Poetry Test

l. alliteration: the repetition of identical or similar consonant sounds, normally at the beginnings

of words. “Gnus never know pneumonia” is an example of alliteration since, despite the

spellings, all four words begin with the “n” sound.

2. allusion: a reference in a work of literature to something outside the work, especially to a

well-known historical or literary event, person, or work. When T.S. Eliot writes, "To have

squeezed the universe into a ball" in "The Love Song of J. Alfred Prufrock," he is alluding to the

lines "Let us roll our strength and all/ Our sweetness up into one ball" in Marvell's "To His Coy

Mistress."

3. antithesis: a figure of speech characterized by strongly contrasting words, clauses, sentences,

or ideas, as in “Man proposes; God disposes.” Antithesis is a balancing of one term against

another for emphasis or stylistic effectiveness. The second line of the following couplet by

Alexander Pope is an example of antithesis:

The hungry judges soon the sentence sign,

And wretches hang that jury-men may dine.

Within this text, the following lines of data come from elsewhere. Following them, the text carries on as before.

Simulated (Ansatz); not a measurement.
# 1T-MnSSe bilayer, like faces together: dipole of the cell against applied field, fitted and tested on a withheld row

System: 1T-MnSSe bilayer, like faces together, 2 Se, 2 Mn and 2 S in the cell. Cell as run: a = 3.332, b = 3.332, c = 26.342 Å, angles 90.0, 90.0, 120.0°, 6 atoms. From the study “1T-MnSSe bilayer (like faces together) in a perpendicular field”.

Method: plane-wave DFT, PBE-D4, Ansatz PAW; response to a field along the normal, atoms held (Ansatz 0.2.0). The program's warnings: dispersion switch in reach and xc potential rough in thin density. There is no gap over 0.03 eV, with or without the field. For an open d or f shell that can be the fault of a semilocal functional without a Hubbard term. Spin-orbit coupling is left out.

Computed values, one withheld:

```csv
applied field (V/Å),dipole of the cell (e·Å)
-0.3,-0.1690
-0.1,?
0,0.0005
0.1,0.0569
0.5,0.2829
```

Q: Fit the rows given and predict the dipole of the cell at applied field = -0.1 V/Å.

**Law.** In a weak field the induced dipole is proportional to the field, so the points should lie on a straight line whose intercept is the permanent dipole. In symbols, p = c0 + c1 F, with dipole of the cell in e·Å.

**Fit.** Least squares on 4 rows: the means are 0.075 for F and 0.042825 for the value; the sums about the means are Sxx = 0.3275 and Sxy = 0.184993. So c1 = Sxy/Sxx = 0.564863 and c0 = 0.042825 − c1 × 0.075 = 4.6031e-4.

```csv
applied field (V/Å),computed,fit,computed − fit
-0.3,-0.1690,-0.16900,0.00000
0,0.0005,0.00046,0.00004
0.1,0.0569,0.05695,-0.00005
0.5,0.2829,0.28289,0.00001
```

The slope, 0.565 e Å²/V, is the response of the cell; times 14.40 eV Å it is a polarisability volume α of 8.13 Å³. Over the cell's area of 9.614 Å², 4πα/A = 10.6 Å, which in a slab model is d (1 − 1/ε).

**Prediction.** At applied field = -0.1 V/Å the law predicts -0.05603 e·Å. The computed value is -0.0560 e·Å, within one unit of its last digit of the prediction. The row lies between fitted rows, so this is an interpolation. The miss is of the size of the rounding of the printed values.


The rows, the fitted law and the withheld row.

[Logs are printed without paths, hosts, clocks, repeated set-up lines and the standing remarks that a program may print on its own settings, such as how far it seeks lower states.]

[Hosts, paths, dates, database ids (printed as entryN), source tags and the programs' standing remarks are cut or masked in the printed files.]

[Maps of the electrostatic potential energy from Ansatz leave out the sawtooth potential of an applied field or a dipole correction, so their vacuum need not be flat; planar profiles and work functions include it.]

4. apostrophe: a figure of speech in which someone (usually, but not always absent), some

abstract quality, or a nonexistent personage is directly addressed as though present. Following

are two examples of apostrophe:

Papa Above!

Regard a Mouse.

-Emily Dickinson

Milton! Thou shouldst be living in this hour;

England hath need of thee . . ..

-William Wordsworth

5. assonance: the repetition of identical or similar vowel sounds. “A land laid waste with all its

young men slain” repeats the same “a” sound in “laid,” “waste,” and “slain.”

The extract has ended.